Vince Vaughn……….Fred Claus
Paul Giamatti……….Nick ‘Santa’ Claus
John Michael Higgins……….Willie
Miranda Richardson……….Annette Claus
Rachel Weisz……….Wanda
Kathy Bates……….Mother Claus
Trevor Peacock……….Papa Claus
Ludacris……….DJ Donnie (as Chris ‘Ludacris’ Bridges)
Elizabeth Banks……….Charlene
Christian Hansen……….Fireman
Kevin Spacey……….Clyde
Bobb’e J. Thompson……….Slam
Allan Corduner……….Dr. Goldfarb

Virtually any Christmas-themed allegory could properly illustrate the agenda of Fred Claus. Like a Christmas tree, it is nice during the holidays, but after December, it is quickly discarded and forgotten. Like a present, Fred Claus looks great on the outside, but one’s enjoyment of that which is inside the wrapping may vary. Like a turkey feast, it leaves you feeling full, but soon you will be hungry again for more of the same. Get the idea? Like most Christmas movies Fred Claus is afraid viewers might miss the point, so prepare to be further beaten over the head with it upon viewing this tale of Nicolas Claus’ disgruntled older brother.

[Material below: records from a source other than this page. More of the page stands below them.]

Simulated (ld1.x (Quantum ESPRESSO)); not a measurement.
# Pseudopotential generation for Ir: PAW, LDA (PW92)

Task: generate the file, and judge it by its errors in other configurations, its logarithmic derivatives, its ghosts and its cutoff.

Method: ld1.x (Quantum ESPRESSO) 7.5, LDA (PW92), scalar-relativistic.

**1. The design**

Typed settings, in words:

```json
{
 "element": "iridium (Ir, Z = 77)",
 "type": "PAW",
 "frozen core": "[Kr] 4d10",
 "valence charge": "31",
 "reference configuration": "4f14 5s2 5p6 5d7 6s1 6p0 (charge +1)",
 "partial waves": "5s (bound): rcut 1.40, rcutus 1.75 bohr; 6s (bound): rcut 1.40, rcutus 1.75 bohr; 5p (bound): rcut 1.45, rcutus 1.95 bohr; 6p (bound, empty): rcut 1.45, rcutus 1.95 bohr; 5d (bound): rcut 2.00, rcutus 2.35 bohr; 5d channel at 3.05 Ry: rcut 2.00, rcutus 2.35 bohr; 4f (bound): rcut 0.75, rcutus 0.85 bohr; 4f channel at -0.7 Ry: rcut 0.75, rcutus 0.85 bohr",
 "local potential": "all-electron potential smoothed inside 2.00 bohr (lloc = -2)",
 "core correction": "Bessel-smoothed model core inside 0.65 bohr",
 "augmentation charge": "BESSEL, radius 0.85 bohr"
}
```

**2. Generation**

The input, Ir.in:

As if the litany of Christmas clichés weren’t enough, audiences are also asked to deal with Vince Vaughn’s aging shtick. But much like Christmas movies themselves, Vaughn’s routine is a comfort food that many don’t mind eating once in a while. Ironically, two tired tastes are combined to make a decent iteration of an old flavor. Yet the makers of Fred Claus squander the opportunity to make something great and instead opt for a sort of Elf rehash. In fact, the film looks a lot like a Christmas movie made after the filmmakers decided they wanted to make all the wrong decisions.

Fred Claus is a perfectly cast, aesthetically pleasing, and calculated misfire. Take Paul Giamatti as Santa Claus, brilliant right? Better still when one witnesses the chemistry between him and Vaughn, but their encounters are too few and intermeshed with too many other plots. Fred hates Santa but is forced to visit the North Pole after Santa bails Fred out from prison and then is coaxed into loaning Fred more money for a business venture that will likely fail. Fred is an aimless deadbeat jaded by living in his little brother’s shadow for years. There is plenty of comedy to be mined from that simple plot, but screenwriters Dan Fogelman and Jessie Nelson feel the need to insert Kevin Spacey as an evil efficiency expert sent to observe Kris Kringle’s operations.

While the addition of Spacey is a pleasant surprise, his presence feels forced and tedious. His involvement diminishes the enjoyment of watching Fred and Santa harass each other. When Fred derails the work of the elves on more than one occasion it begins to seem malicious rather than self-indulgent, which is no fun. Furthermore it sets up for Fred to save the day after Santa gets shut down on Christmas Eve. To be upset with a film like Fred Claus for being contrived is naïve, but why not choose a more organic for these estranged brothers to reconnect? And what is with the failure to address what an awful parent Mother Claus (Kathy Bates) is?

These questions would be worth further inspection if Fred Claus aspired to be anything more than a piece of Christmas commercialism. But around the time Fred is delivering presents to every single child on earth with the unlikely help of Spacey’s efficiency expert who is shown the error of his ways by the injured Santa as “Silent Night” swells in the background, Fred Claus has cycled through every trick available. It may bring a tear to one’s eye, but that tear is met with some feelings of guilt and cynicism. We should not feel obligated to feel emotional at these all too familiar scenes of “Christmas spirit”.

But like that tree, that present, that meal, Fred Claus triggers the expected response in its consumers because Christmas movies are as deeply embedded into our culture’s holiday traditions as singing carols and hanging stockings on the mantle. Thus, it is safer for Fred Claus to be bland and predictable rather than being something uniquely satisfying.